I write this with a degree of uncertainty as to whether it is ready to share as I cannot yet fully defend it against criticisms that I can fully anticipate. Therefore, I ask that you to consider this a novel thought experiment. It extends a past hypothesis upon which I have written concerning a reimagining of matter/anti-matter pairs as singular particle movement in 4d space-time. Reading that article first will be unnecessary; While I will not fully restate that argument here, we will make the case through illustration. I intend to use this as a rudimentary teaching opportunity on germane aspects of quantum mechanics such that one naïve to the topic might come to grasp my hypothesis as a natural extension of the illustration.
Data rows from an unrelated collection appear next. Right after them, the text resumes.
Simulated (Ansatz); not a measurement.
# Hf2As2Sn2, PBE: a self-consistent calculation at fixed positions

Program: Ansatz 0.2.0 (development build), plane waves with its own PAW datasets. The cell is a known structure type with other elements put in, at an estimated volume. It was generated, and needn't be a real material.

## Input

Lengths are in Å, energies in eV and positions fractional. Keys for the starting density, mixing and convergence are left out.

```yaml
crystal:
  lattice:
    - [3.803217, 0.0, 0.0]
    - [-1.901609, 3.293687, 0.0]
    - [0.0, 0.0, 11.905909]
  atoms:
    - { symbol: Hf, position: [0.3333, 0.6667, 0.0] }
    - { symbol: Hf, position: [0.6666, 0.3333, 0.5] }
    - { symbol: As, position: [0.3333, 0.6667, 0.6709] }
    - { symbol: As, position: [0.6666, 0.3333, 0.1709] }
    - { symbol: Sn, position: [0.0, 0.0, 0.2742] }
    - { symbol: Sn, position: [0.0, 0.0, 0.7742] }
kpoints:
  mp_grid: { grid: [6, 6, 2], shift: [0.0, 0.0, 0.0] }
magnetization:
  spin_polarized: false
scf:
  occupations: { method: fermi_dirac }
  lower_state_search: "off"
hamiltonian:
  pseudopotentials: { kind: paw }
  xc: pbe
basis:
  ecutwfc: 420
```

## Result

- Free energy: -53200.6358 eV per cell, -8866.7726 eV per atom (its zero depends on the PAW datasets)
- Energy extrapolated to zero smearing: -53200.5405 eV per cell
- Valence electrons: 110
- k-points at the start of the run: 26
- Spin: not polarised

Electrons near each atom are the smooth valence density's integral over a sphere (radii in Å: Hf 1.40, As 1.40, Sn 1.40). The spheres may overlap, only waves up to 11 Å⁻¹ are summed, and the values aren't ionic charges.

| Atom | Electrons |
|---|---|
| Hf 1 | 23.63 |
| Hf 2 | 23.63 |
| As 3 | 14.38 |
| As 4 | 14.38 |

I will start with the assertion that it is very difficult to believe in quantum mechanics (QM). It predicts the universe behaving in ways that seemingly contradict our experience and intuition of the reality that we have all observed throughout our normal course of life. At the heart of much of this, in my opinion, is the concept of local realism.
Local Realism is the assumption that measurement outcomes are well defined prior to and independent of the measurements themselves.
I will give a (bad) example to make this definition more tangible. If we flip a coin and cover it, there is an expectation that the outcome has already been decided in advance of us looking (or not looking) at it. This is a bad example because it implies human observation, but it is of course the corollary to our real life. QM predicts that Local Realism does not exist at the quantum level (particle sized) even if it appears to at the macro level (coin sized). Einstein expressed skepticism on this and asserted, with others, that the theory of QM was incomplete. He believed that a particle has some definite state where its momentum, mass, spin, etc are objectively defined even if these values are hidden from us. If I throw a ball in the dark, one might not know its trajectory, mass, spin, momentum, color, material, etc, but we can all be pretty confident those facts exist before we measure them at the point the ball strikes you in the face! And they do… but this is not true when it is a particle, so argues QM.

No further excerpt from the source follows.